In these times of great change on both a global and local level, the community must become a focus of support, empowerment, and collaborative work in adapting to the challenges of the 21st Century. Long ago tribal cohesiveness (or the tyranny of feudalism) nurtured the local community. And creative individuals who sought the freedom to take risks and seek new knowledge and paths were held back by community consensus (or sovereign rule) on just how much change how fast was acceptable. Today technology and the accumulation of knowledge (and I'm tempted to add "anti-knowledge") leave many of us searching in vain for the tradition and culture that once anchored us to our human community.
I barely manage to learn a new software program before a new version makes me start anew. In the blink of an eye I am behind, no longer current. Just as I am secure in the knowledge and understanding that the world is flat, astrophysicists question that, not in the immediate sense of our planetary system revolving around the sun, but in the sense that the whole universe may be flat, with other universes located on different planes, so that gravity, but only gravity, can slip right over the edge of the plane on which we exist. And all this to explain why gravity is a weaker force than the physics we know would seem to predict.
Now imagine the frustrations of the astrophysicists if we tried to slow them down to traditions and cultures that might anchor us ordinary folks in the chaos of today's world. The 21st Century is a time of multiverses and multiculturalism. . "String theory" and "singularity" (Cosmological Singularity and the Creation of the Universe) are as likely to pop up in our news sources (on paper or in the ever-expanding electronic media) as is the more welcome just plain English of common sense.

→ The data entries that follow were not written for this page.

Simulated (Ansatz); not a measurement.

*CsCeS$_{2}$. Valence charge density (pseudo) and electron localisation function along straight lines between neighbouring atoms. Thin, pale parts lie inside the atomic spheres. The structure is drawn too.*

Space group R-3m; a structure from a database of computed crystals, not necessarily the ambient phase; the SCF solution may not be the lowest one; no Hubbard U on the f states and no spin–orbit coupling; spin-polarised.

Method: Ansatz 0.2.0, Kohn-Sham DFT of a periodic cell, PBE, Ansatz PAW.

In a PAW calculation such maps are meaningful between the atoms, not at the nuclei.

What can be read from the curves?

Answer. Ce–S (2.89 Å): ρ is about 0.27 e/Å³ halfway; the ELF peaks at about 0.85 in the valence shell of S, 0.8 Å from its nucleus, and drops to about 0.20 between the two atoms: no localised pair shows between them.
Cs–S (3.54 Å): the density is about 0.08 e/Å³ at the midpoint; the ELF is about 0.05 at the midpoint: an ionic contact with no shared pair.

Dear Habermas was named, some ten years ago, after one of the great 20th Century thinkers, Jürgen Habermas, who has spent a lifetime theorizing the hope that one day we can all live together without violence, without exploitation, without imperialism, in a democracy legitimized by a system of law. The "DEAR Habermas" (as in "Dear Abby's" advice column) is our disclaimer to any knowledge of how Habermas himself would answer the questions our students and fellow thinkers tend to ask: "What would Habermas say about . . . " This is not a site on explicating and criticizing the philosophy of Habermas to further new theoretical positions. This is a site for those who, like ourselves and our students, seek a broad understanding of the major conceptual orientations of many thinkers, like Habermas, to develop a manageable framework of theory, methods, and praxis that will guide us as we read the texts of daily events and governance issues in our lives.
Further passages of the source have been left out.